AT the 2025 one-day strategic interactive workshops for heads of institutions, bursars and heads of procurement of the Tertiary Education Tax Fund’s (TETFund) beneficiary institutions in Abuja recently, the Executive Secretary of the Fund, Sonny Echono, made a starling disclosure that smacks of monumental and systematic sleaze involving one the beneficiary tertiary institutions. The yet-to-be-named tertiary institution said to be a four-year-old Polytechnic in the South-East allegedly has just 30 students, even though it has been receiving funds in billions of naira by way of state interventions through TETFund.
Mr Echono was apparently scandalised by the discovery and he had this to say about the disturbing development: “I was so embarrassed when it was brought to my attention that a particular polytechnic in the South-East that has been there for four years has only 30 students.The South-East of all places where if you go to any state, including the northern region, you will see students from the South-East in those institutions, yet this was put at their doorstep, and they have only 30 students and they have been accessing all their annual disbursements.”
While the Executive Secretary’s criticism of the saddening development is in order, his disaffection should not be just about the alleged crookedness of the management of the polytechnic but also about dereliction of duty by TETFund’s management and staff, exemplified by the lack of monitoring and supervision which culminated in the suspected corrupt act. The waste associated with this sordid disclosure was patently avoidable and the party that has a duty to ensure it did not happen must also be held to account, even for possible complicity.
Besides, this story is curious and the fact that the alleged corruption was perpetrated over four years undetected makes the narrative even more unusual. It is yet unclear why Echono did not mention the name of the polytechnic involved in the alleged scandal, especially against the backdrop of the intervention by the Economic and Financial Crimes Commission (EFCC). Putting the identity of the polytechnic within the public domain may even encourage citizens who have information that could help the investigation of the anti-graft agency to come forward.
This out-of-the-ordinary narrative necessarily triggers some reasonable questions, albeit without prejudicing the line of questioning of the culprits by the EFCC: how can a polytechnic which has a Governing Board, Rector, bursary, librarian, lecturers and a number of courses have just 30 students? What happened to its students’ admission exercise in four years? What is the strength of the teaching and non-teaching staff? Were the annual budgets not scrutinised by the National Assembly? Or was it that the National Assembly had been approving budgets that did not indicate the polytechnic’s student population? Had there been no visitation panels to the school? How many courses does the school have and who accredited the courses? Were the courses accredited without verification?
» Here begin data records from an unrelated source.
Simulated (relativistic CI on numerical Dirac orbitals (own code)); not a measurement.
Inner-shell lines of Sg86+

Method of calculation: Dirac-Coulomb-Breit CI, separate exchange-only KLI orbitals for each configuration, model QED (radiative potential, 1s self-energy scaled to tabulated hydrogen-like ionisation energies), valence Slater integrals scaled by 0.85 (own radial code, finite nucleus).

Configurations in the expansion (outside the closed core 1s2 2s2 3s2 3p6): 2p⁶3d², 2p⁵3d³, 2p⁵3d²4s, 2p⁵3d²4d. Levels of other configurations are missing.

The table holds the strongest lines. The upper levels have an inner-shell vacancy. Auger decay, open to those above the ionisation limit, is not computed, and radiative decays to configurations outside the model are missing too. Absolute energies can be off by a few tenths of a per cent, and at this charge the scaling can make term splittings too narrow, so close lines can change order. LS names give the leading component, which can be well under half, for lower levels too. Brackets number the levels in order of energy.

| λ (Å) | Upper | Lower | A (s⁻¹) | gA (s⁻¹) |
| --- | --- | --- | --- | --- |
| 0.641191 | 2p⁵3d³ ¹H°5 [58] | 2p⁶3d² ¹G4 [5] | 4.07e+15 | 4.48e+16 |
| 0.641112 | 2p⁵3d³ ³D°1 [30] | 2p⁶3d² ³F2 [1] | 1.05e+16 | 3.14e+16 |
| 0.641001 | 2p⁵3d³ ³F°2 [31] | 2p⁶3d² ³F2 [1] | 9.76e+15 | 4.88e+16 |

During admissions, there is a certain percentage for catchment areas and non-catchment areas, so how do you have 30 students with this arrangement? What has the Ministry of Education been doing? What has the billions of naira the polytechnic received annually from TETFund been spent on? Evidently, public funds have been flushed down the drain, and sadly so at a time when the country’s tottering economy needs patriotic and prudent officials to manage scarce national resources.
To be sure, the creation or conversion of official bureaucracies as a special purpose vehicle to divert public funds, line the pockets of operators and/or give jobs to the boys, is not novel in this clime. We recall the case of the Ogun State-owned Olabisi Onabanjo University (OOU), which had a guest house with eight rooms at a time, manned by 32 staffers who drew monthly salaries! There is also the September 2022 story of the Professor Mohammed Abdullahi-led National Board for Arabic and Islamic Studies (NBAIS) which allegedly spent N8.5 billion to conduct an examination yearly for students with a staff strength of 5,963! And of the N410 million it claimed to generate yearly, it remitted just N30 million to the official coffers.
The shocking and embarrassing revelations signpost the suboptimal way public funds are deliberately or carelessly managed in the country, often with a view to diverting them, dispensing favours, or lining private pockets. Sadly, everything boils down to ineffective and inefficient management of public resources, not necessarily out of incompetence but usually because of prioritisation of selfish interests over and above public good. This tendency is both criminal and morally reprehensible.
The cases of systematic official sleaze referenced here are not isolated. There are indications that virtually every ministry, department or agency reeks of official corruption. There is therefore the need to look deeper into the instant case while also beaming a searchlight on every office that is vested with power to spend public funds.
Again, and more importantly, the anti-graft war should be refocused to place more premium on preventing corruption by blocking loopholes in bureaucracy in financial matters that unscrupulous persons often latch onto to perpetrate corruption. Conducting postmortems on acts of corruption after enormous damage has been done and sanctioning culprits are not enough, especially when full recovery of the proceeds of crime are hardly assured. It will also help to rein in official sleaze if failure to perform official monitoring/supervisory function that culminates in the loss of official resources to thieves is treated as an act of corruption.
The raison d’être for any academic institution is to train students. Therefore, its existence becomes a subject of interrogation if it has a negligible number of students or no students at all. And it is even worse when such an institution is carrying on, utilising official resources as if it is fulfilling the objective of its creation.
Therefore, the board and management of the unnamed polytechnic which drew huge amounts of money annually from TETFund to cater to the needs of just 30 students should be made to account for this bizarre and sordid state of affairs. The country cannot continue to brook inefficiency and profligacy in the management of public funds under any guise.